Sunday, September 25, 2016

Perspectives on Realism

Having spent a week coming to grips with being labeled a failure by Ohio's Report Card, I've begun to take a more philosophical (and angry) approach to what the scores mean. According to State Superintendent Paolo DeMaria, these grades are a small piece of the multitude of evidence that proves the value of our schools. Let's ignore for a moment that it is also the only piece of evidence that the Superintendent and the ODE have made very public. 

What I find more problematic is the premise that teachers like myself, as well as our students, are supposed to be inspired by the label of failure and redouble our efforts in order to find success. I cannot, however, ignore the reality that this has been made impossible by the ODE and state school board because they have arbitrarily set proficiency rates that automatically label 40-50% of students as failures. These rates have nothing to do with the mastery of content, which is better measured on a daily basis by educators, but rather on a desire to have a certain number of kids fail. State School Board Member Sarah Fowler said as much in a letter to her constituents...

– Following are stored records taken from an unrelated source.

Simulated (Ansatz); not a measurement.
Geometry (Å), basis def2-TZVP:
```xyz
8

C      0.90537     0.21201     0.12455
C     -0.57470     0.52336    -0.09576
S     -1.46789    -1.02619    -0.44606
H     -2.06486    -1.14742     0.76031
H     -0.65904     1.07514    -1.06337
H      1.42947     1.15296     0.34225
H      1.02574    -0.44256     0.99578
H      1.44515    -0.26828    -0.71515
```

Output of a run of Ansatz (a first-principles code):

"The cut scores were set AFTER the kids took the tests and based upon how they performed. This is not an objective standard, rather it is extremely subjective (ie, "how many kids do we want to see pass and how many do we want to see fail?")."

Many of us have been critical of this situation for years. Throughout this time the ODE has proven their mastery of avoiding criticism and reality, steering conversations in the direction of the bullshit rhetoric of rigor and expectations while completely ignoring the facts. All in all, if the team at the Ohio Department of Education has proven anything, it is that they are unable to respond to criticism, constructive as it may be, and are in no way prepared to admit that they may be wrong in order to do what is right for Ohio's students. The very organization tasked with leading our state's education policy is utterly incapable of learning.

Take Jim Wright, Director of Testing for the ODE, for example. In an article published in the Plain Dealer, Mr. Wright explained Ohio's reasoning for it's cut-scores, which determine which students are proficient and which are not. Apparently, the logic was to have our scores look more like the NAEP scores, but not exactly like the NAEP scores. In case you're unfamiliar, the National Assessment for Educational Progress tests students at intervals, both for the purpose of testing mastery and to see progress over time, depending on the test. Using NAEP scores as a marker for proficiency on state assessments is problematic for a variety of reasons. According to the ODE's logic, it's OK if you only sort of use the NAEP scores and otherwise make some shit up from there.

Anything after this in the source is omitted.